This Root Veggie Recipe Will Leave You Wanting More

In Winston-Salem, we reap what we sow — literally.

Just in time for the abundance of root veggies surely to appear in farm stands, we asked local chef Curtis Hackaday at 1703 Restaurant & Catering for a season-inspired rustic recipe.

His recipe didn’t disappoint.

Butternut Wild Mushroom Black Russian Bread Pudding

Servings: 6

12 cups cubed black Russian bread

4 cups cubed butternut squash

4 cups chopped wild mushrooms

1 teaspoon fresh, minced garlic

1/2 cup chopped shallot

1/2 teaspoon chopped rosemary

1/2 teaspoon chopped sage

1/4 cup chopped parsley

2 cups heavy cream

4 eggs

4 tablespoons olive oil

2 ounces brandy

2 cups shredded Parmesan

Salt and pepper

 

Preheat oven to 400 F.

Toss the butternut squash in one tablespoon of olive oil, sprinkle with salt and pepper, and place on a sheet pan. Roast for 40 minutes and remove from heat once al dente.

Spread a layer of bread cubes on the sheet pan and toast for 15 minutes.

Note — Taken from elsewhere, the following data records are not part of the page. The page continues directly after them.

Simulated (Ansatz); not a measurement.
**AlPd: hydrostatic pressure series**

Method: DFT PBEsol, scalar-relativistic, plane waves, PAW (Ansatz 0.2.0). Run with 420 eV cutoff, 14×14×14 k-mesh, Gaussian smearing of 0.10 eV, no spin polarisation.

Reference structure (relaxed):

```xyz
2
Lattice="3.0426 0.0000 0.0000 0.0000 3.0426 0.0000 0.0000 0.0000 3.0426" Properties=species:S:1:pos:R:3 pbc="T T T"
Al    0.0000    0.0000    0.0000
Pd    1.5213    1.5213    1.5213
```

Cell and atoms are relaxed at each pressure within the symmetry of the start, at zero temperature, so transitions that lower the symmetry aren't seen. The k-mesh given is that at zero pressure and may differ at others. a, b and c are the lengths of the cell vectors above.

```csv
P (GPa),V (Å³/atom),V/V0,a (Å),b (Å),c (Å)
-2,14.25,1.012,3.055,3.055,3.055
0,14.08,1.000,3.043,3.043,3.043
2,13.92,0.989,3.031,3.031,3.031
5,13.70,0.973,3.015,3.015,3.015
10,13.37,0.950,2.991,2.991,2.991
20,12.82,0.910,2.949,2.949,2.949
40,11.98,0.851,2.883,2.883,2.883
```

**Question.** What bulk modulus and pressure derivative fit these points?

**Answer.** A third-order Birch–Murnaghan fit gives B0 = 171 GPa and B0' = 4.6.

In a sauté pan, sweat shallots for 2 minutes. Add wild mushrooms and cook while stirring as the mushrooms release their liquid and it begins to evaporate. Add the garlic, sage, and rosemary and cook for one more minute. Add the brandy and cook for another 30 seconds. Remove from the heat.

Whisk cream and eggs together with parsley, salt, and pepper. Add the toasted bread, butternut squash, mushroom mixture, and cheese. Let stand for 10 minutes.

Portion bread mixture into six 3-inch ramekins and bake for 25-30 minutes or until firm.